Saturday, April 26, 2008

"So, what, he gets a medal for correctly identifying a feeling?"
What's an apology worth? When does "I'm sorry, and I learned something" give way to "I know better but I fucked things up anyway"? It depends on the recipient's particular flavor of co-dependency, their propensity to think, "This will be the last time; it will all change with me." Sometimes it's about a person's sense of self-worth: "I deserve [this or that type of treatment] because I'm [damaged in this or that way]." For me, often, it's about balance: "Everything has been good for awhile. I'm strong. I can handle this right now."

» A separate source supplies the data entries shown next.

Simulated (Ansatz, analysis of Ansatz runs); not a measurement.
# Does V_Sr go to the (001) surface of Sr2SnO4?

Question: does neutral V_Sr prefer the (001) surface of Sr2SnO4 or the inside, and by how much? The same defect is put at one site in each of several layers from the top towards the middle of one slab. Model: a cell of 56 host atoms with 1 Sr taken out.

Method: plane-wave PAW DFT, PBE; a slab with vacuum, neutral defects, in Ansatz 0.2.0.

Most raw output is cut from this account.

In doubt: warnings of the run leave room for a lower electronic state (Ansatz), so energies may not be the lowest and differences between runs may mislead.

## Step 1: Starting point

Mostly, though, I think it's about my propensity to behave the same way. To sympathize. To relate. I do, on some level, forgive behavior that I can see myself repeating in a reasonably short timeline (or have already manifested not long ago). And I can't be dishonest about who I am. Well, maybe I can to you, but not to myself. Not any more than I can wear a navy-blue suit and feel at home. But that doesn't mean I don't still behave in ways that I know are beyond me, beneath me. Ways that I know, at "my age," are bad/wrong/inappropriate/immature/whatever.

So, as messed up as it is, aren't I forgiving you in order to forgive myself? Isn't it all just a ruse to excuse myself for behavior that the better part of me can't abide? And what does that say about me, that I let both of us treat me this way?